Close this search box.
Close this search box.

Pennsylvania Legislative Alert

The Pennsylvania House Urban Affairs Committee is scheduled to consider multiple bills that will impact community associations at its meeting on Tuesday, September 28, 2021. CAI’s Pennsylvania Legislative Action Committee (PA LAC) supports some of these bills, and is opposed to two of the bills. 

House Bill 1795 – Voting Procedures in Community Associations

CAI’s PA LAC is opposed to House Bill 1795. The provisions of this legislation would, if adopted, have a significant impact on the conduct of elections within Pennsylvania’s community associations. The bill as originally introduced contains provisions CAI opposes. CAI has met with the bill’s sponsor, State Representative Rosemary Brown, on numerous occasions to seek changes to the proposed legislation to mitigate the LAC’s concerns regarding the significant impacts this legislation would have on the conduct of elections within all community associations in the Commonwealth. The LAC appreciate the changes which have been proposed so far; however, irregularities happen extremely infrequently in common interest ownership community (CIOC) elections. In fact, merely getting volunteer candidates to fill all open positions is the number one election problem facing CIOCs today.  Any proposal which would further discourage volunteers from serving on CIOC boards would be detrimental to these communities.

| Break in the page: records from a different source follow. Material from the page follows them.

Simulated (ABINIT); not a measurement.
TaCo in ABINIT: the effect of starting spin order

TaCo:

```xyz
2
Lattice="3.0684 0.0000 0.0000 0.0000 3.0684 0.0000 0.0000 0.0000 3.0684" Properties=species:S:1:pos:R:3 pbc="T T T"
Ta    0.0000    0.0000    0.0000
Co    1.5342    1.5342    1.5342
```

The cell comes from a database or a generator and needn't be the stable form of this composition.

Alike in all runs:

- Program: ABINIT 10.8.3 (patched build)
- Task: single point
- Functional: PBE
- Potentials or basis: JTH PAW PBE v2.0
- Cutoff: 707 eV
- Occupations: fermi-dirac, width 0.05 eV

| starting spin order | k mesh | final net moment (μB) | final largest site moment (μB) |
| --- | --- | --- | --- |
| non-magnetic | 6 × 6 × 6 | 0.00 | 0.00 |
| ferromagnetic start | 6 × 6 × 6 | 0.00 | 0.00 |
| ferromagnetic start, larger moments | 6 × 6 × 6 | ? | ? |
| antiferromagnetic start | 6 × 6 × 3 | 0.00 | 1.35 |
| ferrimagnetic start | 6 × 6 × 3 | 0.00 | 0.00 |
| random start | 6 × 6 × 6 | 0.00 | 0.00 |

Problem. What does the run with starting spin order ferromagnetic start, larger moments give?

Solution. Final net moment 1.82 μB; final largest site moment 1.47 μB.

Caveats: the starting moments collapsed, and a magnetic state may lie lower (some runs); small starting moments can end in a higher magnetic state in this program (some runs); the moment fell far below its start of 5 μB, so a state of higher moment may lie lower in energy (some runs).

The LAC’s primary point of opposition lies with the penalty provisions of the Bill. CAI’s practitioners strongly believe the penalty section is too extreme. As noted above, recruiting homeowners to volunteer to serve as elected board members in community associations is already very difficult in most CIOCs. Subjecting these volunteers to potential criminal penalties, or civil penalties not covered by insurance, would have a severe chilling impact on a community association’s ability to attract the competent volunteers needed to govern the association. Moreover, the proposed penalty provisions may incentivize the filing of lawsuits against CIOCs for matters entirely unrelated to elections, which is detrimental to CIOCs and their members and lies inapposite to the apparent intent of the legislation.  As a result, even with amendments submitted by Representative Brown, CAI remains opposed to this Bill.

House Bill 1840 – Real Estate Disclosure

CAI’s PA LAC is opposed to House Bill 1840. The provisions of this legislation are not likely to solve the consumer issues articulated by the Bill’s sponsors. CAI believes the major provisions of this Bill already exist in the law, and those which are new are more likely to engender confusion and prospective litigation.

House Bill 731 – Community Association Data Transparency

CAI’s PA LAC supports House Bill 731. This legislative proposal stems from a 2011 Pennsylvania Joint State Government Commission (JSGC) report titled Common Interest Ownership Communities (CIOCs) in the Commonwealth of Pennsylvania pursuant to House Resolution 350 of 2009.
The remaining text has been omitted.